3 Steps to Getting Ready to Get Out
Step 1. Schedule Your Pre-Separation Counseling Appointment
Your first step in the separation process is to go to your installation's Transition Assistance Office. Each service has its own way of doing things; this is also true with the Transition Assistance Offices. In most cases, you will find the Transition Assistance Office located inside your installation's Family Center.
Listed below is the name of each service’s Transition Assistance Program:
- Army: Soldier for Life - Transition Assistance Program
- Air Force: Transition Assistance Program
- Navy: Transition Goals, Plans, Success
- Marines: Transition Readiness Program
- Coast Guard Transition Assistance Program
You may schedule your Pre-Separation counseling appointment at your installation Transition Assistance Office any time within a year before your planned separation date. However, since it takes time to prepare for an effective transition, be sure to contact your Transition Assistance Office at least 180 days before your separation. By law Pre-Separation counseling (completion of DD Form 2648, "Pre-Separation Counseling Checklist") must occur no later than 90 days prior to separation; therefore, if you have not had an appointment 90 days before separation, call the Transition Assistance Office or your Career Counselor and schedule a visit immediately. However, it is strongly recommended that you set up your Pre-Separation counseling appointment at least 180 days prior to separation.
Step 2. Review the Pre-Separation Counseling Checklist
Your Transition Counselor or Command Career Counselor will walk you through the Pre-Separation Counseling Checklist, which helps ensure that you will receive the necessary assistance and advice to benefit fully from the wide range of services and entitlements available to you. The checklist is required by law to be filed in the official military personnel record of each Service member receiving the counseling.
At this meeting, the Transition Assistance Office or Command Career Counselor will:
- Assist you in developing an individual needs assessment.
- Identify helpful relocation resources.
- Offer immediate and long-range career guidance.

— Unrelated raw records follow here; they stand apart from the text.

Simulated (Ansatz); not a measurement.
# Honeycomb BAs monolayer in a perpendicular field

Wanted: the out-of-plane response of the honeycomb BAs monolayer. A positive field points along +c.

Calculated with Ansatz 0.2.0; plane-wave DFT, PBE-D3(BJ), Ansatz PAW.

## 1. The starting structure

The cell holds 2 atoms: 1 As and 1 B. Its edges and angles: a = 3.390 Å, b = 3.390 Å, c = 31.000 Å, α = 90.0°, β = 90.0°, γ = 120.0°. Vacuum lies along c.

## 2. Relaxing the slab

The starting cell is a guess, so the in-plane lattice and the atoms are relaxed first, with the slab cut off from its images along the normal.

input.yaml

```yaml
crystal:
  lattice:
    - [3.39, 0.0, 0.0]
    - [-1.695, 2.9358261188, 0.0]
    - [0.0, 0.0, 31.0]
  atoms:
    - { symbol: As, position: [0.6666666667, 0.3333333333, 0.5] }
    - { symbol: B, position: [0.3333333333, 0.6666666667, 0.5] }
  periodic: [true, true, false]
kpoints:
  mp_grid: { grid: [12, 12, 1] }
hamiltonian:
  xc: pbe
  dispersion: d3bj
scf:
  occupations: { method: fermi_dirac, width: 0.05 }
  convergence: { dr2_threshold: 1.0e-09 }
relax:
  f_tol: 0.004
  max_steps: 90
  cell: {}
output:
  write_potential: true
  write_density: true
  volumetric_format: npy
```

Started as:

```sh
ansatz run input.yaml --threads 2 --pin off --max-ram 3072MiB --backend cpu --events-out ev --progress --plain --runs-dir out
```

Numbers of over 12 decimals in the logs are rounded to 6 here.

- Provide benefits counseling.
- Refer you to other service providers for any additional assistance you may require.
Step 3. Draft Your Individual Transition Plan (ITP)
An ITP is your personal road map for attaining employment, education, technical training, and entrepreneurship objectives. The ITP provides the framework for you to perform detailed assessments of your personal and professional preparedness to achieve realistic career goals after separation from active duty. It also identifies actions and activities associated with transition while providing a means to discover and explore interests and skills that may lead to potential career paths. The ITP is a living document that is created and maintained by you.
Each transition has three key decision points which must be considered when creating your ITP. As you proceed through the transition process it is important to consider the following major decision points:
- Money Decisions – Deciding how to best manage your finances will help you deal with changes in pay, compensation, and living expenses. This guide will give you information on your financial benefits, life insurance, Thrift Savings Plan, and creating a household budget.
- Benefit Decisions – Choosing which of the available benefits to apply for and deciding when and where to start. This guide will help you explore your benefits like the GI Bill, VA Home Loans, Health Care, and more.
- Job Decisions – Weighing your career options – choosing whether to pursue your current career path or start over and go back to school. This guide has information to help you learn about everything from writing resumes to exploring your employment opportunities to how to start a small business.